It's been out for a while now, so I suppose someone already pointed it out; but on the off chance no one has, I thought I'd point out this erratum in THE DRAGONS OF BABEL, in case you want to go all Chip Delany on us and start keeping lists:

p. 132 of the hardback, halfway down the page, the paragraph beginning "The wodewose raised the pipe again..."; the second sentence reads "Will was barely about to leap back from it in time", but presumably ought to read "Will was barely able to leap back from it in time".

...Left as a comment to your latest post since I couldn't think of how else to get it to you without a stamp.

Incidentally, I've loved the first 132 pages...

Michael Swanwick said...

Thank you much, Stephen. I'll make a note of this, and get it changed when the book goes out of print and then back in again.

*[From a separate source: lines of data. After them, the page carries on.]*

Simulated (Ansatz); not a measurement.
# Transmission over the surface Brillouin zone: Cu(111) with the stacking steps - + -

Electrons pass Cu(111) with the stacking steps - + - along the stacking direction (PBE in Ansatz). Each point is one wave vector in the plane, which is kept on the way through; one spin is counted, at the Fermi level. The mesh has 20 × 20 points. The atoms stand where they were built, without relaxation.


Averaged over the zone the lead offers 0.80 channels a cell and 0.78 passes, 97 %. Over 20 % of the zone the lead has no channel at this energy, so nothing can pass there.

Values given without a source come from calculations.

This is exactly the kind of typo that is most hard to prevent. Not only does it involve a rather bland adjective turning to a rather bland preposition, but it's set right in the middle of a fight scene, which for a writer is one of the least interesting parts of a book.

Oh, and you're the first to point that out. Sharp eye you've got there!

Stephen said...

Continuing my 'posting here just cause...'

I wonder how many people read Dragons of Babel in the same month as they read Lud-of-the-Mist (as I did, both more or less inspired by your Readercon interview (and I read Hope in the Mist too, just for completion's sake, which I also liked a lot)). It was fun to see the various nods: not only fennel, which you mention on the blog somewhere IMS, but the shout-out to the Debatable Hills, the use of the Moon/Stars/Sun/Apples oath, and even in vocabulary choice (perhaps I'm wrong -- but would you really have used "cicerone" otherwise?).

I'm almost tempted to go reread Iron Dragon's Daughter to see if you did the same there. Hmmm.

And I wonder how many books which I have read too long ago, or have not yet read at all, did you nod to that I missed? (These "dragons" of yours, for instance: it seems to me that some writer somewhere used something similar, except a lizard, not a machine. Now where was that?)

Anyway, I thoroughly enjoyed the book (as I have all your novels), and eagerly await the possible third "dragons" book. Are any of the short stories about this universe *not* simply excerpts from the books (i.e. I wouldn't have read them just having read the novels)?

Oh, and, incidentally, I read the Stone Lion's Tale out loud to my wife the other night; it works quite well as a stand-alone story, and a good one for reading outloud. The punchline ("Oh, him?") had her in stitches...

Michael Swanwick said...

Wow. That's a very thoughtful commentary, and I apologize that I can't respond to it in any detail. (I'm at a tricky place in the new novel.)

I don't think I read the lizards book you mention, but I could be wrong. Consciously, the strongest influence on my dragons were Le Guin's in the Earthsea books -- though hers are nothing like the evil bastards mine are.

But, yes, my two dragon novels are chock-a-block with references to classic fantasies. Some can be found in the acknowledgments. Most are simply there because ... well, because the novel is so ample and commodious a form that I COULD.

And of course it's pleasant to have a connection, however tenuous, between my books and those that most moved me.

Stephen said...

I don't think I read the lizards book you mention, but I could be wrong.

That was supposed to be a joke, with me pretending to only vaguely realize that the entire notion of dragons predated your books (by "lizard" I just meant "not a machine"). Ah well. "Fail", as the kids say these days.

I like LeGuin's dragons. But I suppose my favorite dragon is Smog...

Good luck with the novelistic trickiness.

Stephen said...

(And by "fail" I mean on my part, of course, not yours.)

Michael Swanwick said...

Ahhhh. Earth humor. I understand now.